Data insecurity starts with the workforce, cybersecurity experts say. But competition with other industries for top talent is fierce.
“Last year we saw over 6,000 cybersecurity job postings in the healthcare industry,” said Matt Sigelman, CEO of Burning Glass Technologies, a job market research organization. There were 82,900 computer security jobs across all U.S. industries in 2014, with an 18% job growth over 10 years, according to the U.S. Labor Department.
Common recruitment strategies in healthcare put it at competitive disadvantage, Sigelman said.
In other industries, headhunters look for advanced technical knowledge. But in healthcare, “those skills were emphasized a lot less,” he said.

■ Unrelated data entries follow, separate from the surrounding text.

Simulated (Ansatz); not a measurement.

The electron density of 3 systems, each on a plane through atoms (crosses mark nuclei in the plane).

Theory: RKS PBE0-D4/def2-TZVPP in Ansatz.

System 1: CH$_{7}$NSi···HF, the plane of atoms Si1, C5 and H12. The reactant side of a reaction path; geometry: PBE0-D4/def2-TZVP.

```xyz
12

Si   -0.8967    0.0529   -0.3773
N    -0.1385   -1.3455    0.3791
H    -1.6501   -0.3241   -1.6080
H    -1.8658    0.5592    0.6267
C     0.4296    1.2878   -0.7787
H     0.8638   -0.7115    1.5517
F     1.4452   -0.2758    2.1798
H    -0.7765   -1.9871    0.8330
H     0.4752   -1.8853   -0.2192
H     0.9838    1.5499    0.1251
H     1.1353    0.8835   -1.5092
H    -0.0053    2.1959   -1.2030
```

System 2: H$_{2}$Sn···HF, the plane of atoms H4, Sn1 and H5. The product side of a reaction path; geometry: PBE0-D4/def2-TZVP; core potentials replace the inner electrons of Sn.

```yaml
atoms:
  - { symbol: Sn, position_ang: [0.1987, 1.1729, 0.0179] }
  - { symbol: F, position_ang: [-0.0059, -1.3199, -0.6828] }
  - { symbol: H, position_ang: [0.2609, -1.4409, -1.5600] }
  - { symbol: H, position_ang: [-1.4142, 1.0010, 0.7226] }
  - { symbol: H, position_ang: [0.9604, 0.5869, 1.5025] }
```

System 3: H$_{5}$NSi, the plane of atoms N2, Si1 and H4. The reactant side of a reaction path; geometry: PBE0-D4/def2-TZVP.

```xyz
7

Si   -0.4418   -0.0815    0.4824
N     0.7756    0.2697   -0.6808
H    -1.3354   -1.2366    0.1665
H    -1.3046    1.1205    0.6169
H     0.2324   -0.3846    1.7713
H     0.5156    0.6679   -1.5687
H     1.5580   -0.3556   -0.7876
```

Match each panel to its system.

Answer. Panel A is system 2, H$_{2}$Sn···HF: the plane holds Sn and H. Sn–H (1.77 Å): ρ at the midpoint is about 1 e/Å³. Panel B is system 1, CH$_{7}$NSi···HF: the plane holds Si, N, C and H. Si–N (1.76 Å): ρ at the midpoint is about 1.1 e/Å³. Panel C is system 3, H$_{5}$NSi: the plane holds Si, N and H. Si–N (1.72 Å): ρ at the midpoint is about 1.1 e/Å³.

Healthcare “people were asking for business skills like project management, staff management, HIPAA, asking people to wear a bunch of hats on the same head. That significantly restricts the pool (of candidates) to people who have healthcare experience,” Sigelman said.
Another problem is low pay. The average salary for a cybersecurity pro across all industries last year was $90,435; in healthcare it was $76,033, he said.
Michael Ebert, a partner at KPMG, said he came out of two recent healthcare board meetings at which members approved pumping up funding for cybersecurity. But “I don't see it consistently out there,” he said.
Healthcare employers are more inclined to invest in cybersecurity technology than people, said Lee Kim, director of privacy and security at Healthcare Information and Management Systems Society.
“We're hearing organizations saying cybersecurity is a priority, but we're not seeing it in terms of staffing up,” said Lorren Pettit, vice president for health information systems at HIMSS.
Many of those who are in the hunt for talent are having a tough time, according to experts, and a plurality (40%) of respondents to a Modern Healthcare readers' survey disagreed strongly or somewhat when asked if there is a strong talent pool of well-trained cybersecurity workers.
Despite numerous headline-grabbing breaches, including the extraction by hackers of 78 million members' data from Anthem in 2015, a recent HIMSS survey showed organizations didn't budget more for security in 2016 than they did in 2015, Kim said.
Finding and training 50,000 new healthcare cybersecurity workers “would be a good goal over the next three to four years,” said David Finn, health IT officer for Symantec, a Mountain View, Calif., security firm.
“Healthcare has been underfunding security for a decade or more,” Finn said. “We haven't made the investment and not just in dollars. Senior executives still don't see security as part of daily operations and daily routines, he said.
Last October, Brown University launched its first class in an executive master's degree program in cybersecurity with 27 students. They have backgrounds in more than a dozen different industries.
But only one has ties to the healthcare industry—indirectly—by working for a technology company “that is very much a supplier of IT services for healthcare,” said Alan Usas, program director. “It's odd, given the nature of the healthcare business, we haven't seen healthcare.”
Intermountain Healthcare was one of healthcare's earliest developers of a security operations center. Its staff of around 20 maintains constant surveillance of all the integrated delivery network's IT systems.
The Salt Lake City-based system recruits interns from the computer science programs at three Utah universities to work in the center. That helps develop a pipeline of talent.
“It's a great way for these younger people to get some experience in security,” said Marc Probst, CIO at Intermountain. “We're having those folks for about a year. Machines watch the systems, and the security operation center personnel watch the machines. It's been great for us.”
Probst said Intermountain's experienced cybersecurity workers, who can earn 30% more by going outside healthcare, are being poached “all the time.” Intermountain plans accordingly.
“We get good people and train them up and get the services from them,” he said. And when they leave, “We congratulate them and bring up the next one.”